Diversity Matters Newsletter

When most people think of Charles Grant, they think of an incredibly busy lawyer and someone dedicated to the community. To those people who wonder where he finds the time to accomplish everything he has accomplished, Charles would say it is the only way he knows. One of 15 children born to Roscoe C. Grant Sr. and Verleon H. Grant, Charles was raised in Nashville and learned from his parents the value of hard work, participation in politics and community service, and commitment to justice and equality.

Charles’ father, a local businessman, was for many decades a state board member of the Tennessee Republican Party and served as a delegate to the 1948 Republican national convention (along with Howard Baker Sr., the former Senator’s father, among others). His mother, an ardent Democrat, volunteered what little spare time she had to many local races, which included the Nashville Sheriff’s office and the city council campaigns of Z. Alexander Looby. While Mrs. Grant never preached of the need to serve others, she led by example and it was expected in her household.

Mr. Grant’s untimely death when Charles was eight left Mrs. Grant a single parent to their 15 children. To support them, she worked as a state teacher of juvenile delinquents during the day and as a waitress in the evening. It is little wonder that Charles acquired his tireless work ethic with such a role model.

After graduating from high school, Charles enlisted in the United States Air Force, serving our country for three years. While serving in the Air Force, Charles was trained as a linguist at the Defense Language Institute Foreign Language Center in Presidio of Monterey, California. For 53 weeks, Charles’ days were filled with eight hours of instruction and three hours of study. At the end of the course of study, Charles was fluent in the Vietnamese language. Upon completion of his service with the U.S. Air Force, Charles enrolled and graduated from the Citadel. Charles then made the decision to pursue a career in law and enrolled at Washington and Lee University School of Law.

If you know Charles at all, you know that the hard work and community service values instilled by his mother remain very much a part of his life today. In addition to his thriving practice, which includes defending clients in complex employment litigation, class actions and collective actions, litigation concerning claims under Employee Retirement Income Security Act (ERISA), and discrimination and harassment under state and federal laws, Charles has received a number of awards for his pro bono efforts, including Baker Donelson’s pro bono attorney of the year award, the Tennessee Bar Association’s Harris Gilbert Pro Bono Award, and the Nashville Pro Bono Program Volunteer of the Year Award. His considerable community involvement is reflected in his service on a number of nonprofit Boards, including Project Reflect (which founded Smithson-Craighead, Nashville’s first charter school), the Nashville Business Incubation Center, and the Ladies’ Hermitage Association Board.
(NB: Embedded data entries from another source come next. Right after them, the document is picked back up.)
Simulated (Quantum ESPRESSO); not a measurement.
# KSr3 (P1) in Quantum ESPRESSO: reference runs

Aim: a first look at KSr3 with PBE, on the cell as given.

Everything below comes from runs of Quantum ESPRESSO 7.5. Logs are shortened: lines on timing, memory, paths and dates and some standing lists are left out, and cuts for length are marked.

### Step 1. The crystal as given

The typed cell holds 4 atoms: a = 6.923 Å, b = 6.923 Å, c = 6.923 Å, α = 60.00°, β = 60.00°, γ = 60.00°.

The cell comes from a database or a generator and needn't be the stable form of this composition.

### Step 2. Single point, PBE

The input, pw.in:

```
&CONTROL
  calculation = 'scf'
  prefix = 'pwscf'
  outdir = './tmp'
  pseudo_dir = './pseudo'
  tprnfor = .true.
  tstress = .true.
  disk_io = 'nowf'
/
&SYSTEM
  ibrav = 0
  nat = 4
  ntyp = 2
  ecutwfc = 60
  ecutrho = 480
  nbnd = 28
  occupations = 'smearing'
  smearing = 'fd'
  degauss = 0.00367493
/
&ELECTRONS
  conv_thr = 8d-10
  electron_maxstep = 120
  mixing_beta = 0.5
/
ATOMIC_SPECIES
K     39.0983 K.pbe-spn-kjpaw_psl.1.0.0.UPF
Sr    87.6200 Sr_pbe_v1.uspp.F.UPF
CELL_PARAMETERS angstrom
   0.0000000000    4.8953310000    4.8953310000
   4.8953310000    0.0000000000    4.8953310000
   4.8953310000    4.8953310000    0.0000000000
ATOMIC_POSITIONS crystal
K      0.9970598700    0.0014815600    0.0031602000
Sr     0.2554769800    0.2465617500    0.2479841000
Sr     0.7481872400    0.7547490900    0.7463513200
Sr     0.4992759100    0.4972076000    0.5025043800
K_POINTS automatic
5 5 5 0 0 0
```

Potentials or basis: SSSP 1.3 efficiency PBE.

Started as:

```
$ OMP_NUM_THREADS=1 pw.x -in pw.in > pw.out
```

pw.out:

Since joining Baker Donelson in 2004, Charles has become very active in the Firm, particularly in the area of recruiting. Charles is the Chair of the Recruiting Committee for the Nashville office and has recruited nationally for the Firm. He thinks involvement in recruiting is crucial, especially with regard to minorities, women and other under-represented groups. Charles’ strong commitment to diversity was recognized when he received the Tennessee Bar Association President’s Award in 2006 for his work on the Diversity Summit, at which leaders of the bar from around Tennessee came together to strategize how to increase racial diversity in the legal profession. The event culminated with a keynote address by Fred Gray, the distinguished attorney who represented Dr. Martin Luther King Jr., Rosa Parks and other civil rights luminaries.

Charles also devotes substantial time and effort in training and mentoring young lawyers. One of his most prized pupils is a Baker Donelson alum, Nikki Smith-Bartley. When asked how Charles helped her to develop and grow as a young lawyer, Nikki said, “[Charles] was an excellent mentor. He always provided constructive criticism and praise. He helped my development because he provided me with ample opportunities to get hands-on experience, while providing the appropriate guidance along the way. I appreciated that he trusted me and was an advocate for me. For that reason, he was also considered a friend. Furthermore, he was an outstanding attorney with an abundance of experience and knowledge. As such, I found him to be an invaluable resource.”

Although Charles maintains a busy schedule with work and community service, he always finds time for family. When not in the office, Charles enjoys spending time with his wife Terry and their two sons, Donovan (21) and Denmark (20), as well as his siblings. Charles also enjoys reading, long walks and occasional runs through his neighborhood to decompress. Like so many of the committed and involved attorneys at Baker Donelson, Charles does what he does because operating in excellence is the only way he knows.